There are a variety of reasons you may need to hire a structural engineer; the most common is if you are starting a remodel project and need an expert to tell you (or your contractor) whether your planned removal or addition of walls and structural features is safe and meets local building code requirements. Homebuyers or sellers may call in a structural engineer to look at plans or conduct a physical inspection to verify structural soundness and rule out potential problems. A home inspection may include looking at structural areas of a home, including the foundation, roof, ceilings and walls, porches or other structures attached to the main building, and anything else that might raise concerns about the building's structural soundness. You will likely want to hire a structural engineer to offer guidance, draw up plans, complete an inspection or even offer project management services if:
You’re building an addition
You’re significantly changing the layout of the home
You can see structural damage to the building
You need independent project management from someone who is not completing the work
- You are buying or selling a home in which any of the above has taken place
Structural engineers may work independently or may be on staff at a civil engineering or architecture firm. In some cases, your general contractor can refer you to a structural engineer or will be able to call someone they regularly work with who can inspect the structure, make recommendations, and even draw up plans for necessary alterations or reinforcement. Some structural engineers charge a flat rate for certain types of consultation, such as inspections,while others will charge an initial fee to make a site visit, then charge by the hour after that. Hourly rates for a structural engineer range from $100 to $150.
Dave Johnson, owner of Full Moon Engineering in Westminster, Colorado, charges $200 to visit a client’s site and inspect the building for structural soundness. If the client needs more than an hour or so of his time, he charges $125 per hour after that.

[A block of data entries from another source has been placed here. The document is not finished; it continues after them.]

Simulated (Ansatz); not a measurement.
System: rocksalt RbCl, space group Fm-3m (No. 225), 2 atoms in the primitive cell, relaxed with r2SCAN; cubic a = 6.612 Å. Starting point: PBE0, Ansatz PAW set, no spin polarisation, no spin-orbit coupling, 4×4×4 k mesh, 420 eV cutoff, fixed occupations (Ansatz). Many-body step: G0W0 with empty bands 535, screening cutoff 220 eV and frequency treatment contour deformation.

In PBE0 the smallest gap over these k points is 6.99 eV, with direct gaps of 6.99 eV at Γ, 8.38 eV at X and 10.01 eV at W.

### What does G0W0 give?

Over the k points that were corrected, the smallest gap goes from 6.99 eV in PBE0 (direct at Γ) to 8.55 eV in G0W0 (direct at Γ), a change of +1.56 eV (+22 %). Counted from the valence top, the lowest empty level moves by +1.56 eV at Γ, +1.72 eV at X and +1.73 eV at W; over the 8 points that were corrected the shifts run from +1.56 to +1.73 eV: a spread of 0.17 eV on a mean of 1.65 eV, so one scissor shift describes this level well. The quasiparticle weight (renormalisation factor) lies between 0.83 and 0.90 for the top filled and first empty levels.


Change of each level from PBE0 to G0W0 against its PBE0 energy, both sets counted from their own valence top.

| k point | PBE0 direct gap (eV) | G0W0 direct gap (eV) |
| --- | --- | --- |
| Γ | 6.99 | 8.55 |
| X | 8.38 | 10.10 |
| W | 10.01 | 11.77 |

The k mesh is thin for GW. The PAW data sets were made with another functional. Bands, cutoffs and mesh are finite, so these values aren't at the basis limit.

If you are remodeling a part of your home and need an engineer to draft plans indicating the type and number of beams, columns or other structural supports that must be installed, for example, you should budget $350-$600. Johnson of Full Moon Engineering says he recently visited a client’s home to inspect a wall they were planning to remove and drew up plans for the client’s contractor indicating how to reinforce the structure after removing about 10 feet of load-bearing wall. After the $200 site visit fee, Johnson says the plans cost an additional $400.
If your home has an attached structure that is in disrepair, such as a porch, deck, staircase or other structure that is 4 or more feet off the ground, it may be a good idea to have a structural engineer take a look before having a contractor or builder reinforce or rebuild the structure. If it’s simple, you may not need the engineer to draw up plans, but paying $150-$200 for an inspection can prevent worries about safety later on. If you need to obtain a building permit for the project, you may be required to have a structural engineer sign off on the work and/or inspect the project.